As he flew into Johannesburg last June for a four-day visit frostily ignored by the South African government, New York's Senator Robert Kennedy told the welcoming crowd: "We shall not always agree." That was an understatement, at least as far as the apartheid policymakers were concerned. Last week there was absolutely no agreement when Bobby announced he plans to return next summer at the invitation of Johannesburg's South African Foundation, a private businessmen's group. "Nothing of the sort," snapped a foundation official. "We never invited Kennedy here, and we have no intention of doing so."

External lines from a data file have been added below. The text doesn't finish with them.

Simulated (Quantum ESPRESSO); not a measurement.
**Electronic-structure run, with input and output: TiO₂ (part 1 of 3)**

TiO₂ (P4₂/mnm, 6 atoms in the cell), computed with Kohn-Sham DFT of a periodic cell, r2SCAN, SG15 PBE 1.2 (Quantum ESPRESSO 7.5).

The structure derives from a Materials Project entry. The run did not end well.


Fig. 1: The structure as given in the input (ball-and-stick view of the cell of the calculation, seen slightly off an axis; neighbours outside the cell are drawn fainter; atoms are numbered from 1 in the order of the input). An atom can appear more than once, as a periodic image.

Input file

The three-piece wine-red velvet getup might have sold well in London's Carnaby Street. As it happened, the gear was up for grabs on more conservative New Bond Street, where Sotheby's was auctioning off a suit worn by King

George III in the days when he was taxing the shirt off his American colonies. A colonial very nearly got the threads back. Industrialist Jack Stallworth of Mobile, Ala., had a friend bid $500 for the wine-red number and three other 18th century outfits, only to have Lady Cecilia Howard, owner of Castle Howard in Yorkshire, outbid him by $18 for the King's old clothes.

When Supersalesman Matthew J. Culligan took over NBC radio in 1956, its operations were a staggering $3,000,000 in the red. Within three years, Joe Culligan had set the radio network to humming profitably along again. Later, as president of the beleaguered Curtis Publishing Co., his skill at troubleshooting misfired, and he was forced out after an executive-suite revolt. But, as he is fond of saying, "a comeback career seems to be my lot." Now he has gone back to radio, this time as president of the nation's biggest network, the Mutual Broadcasting System. Culligan wants to expand the system from 519 affiliated stations to 600. That, he suggested, "would be a happy little universe."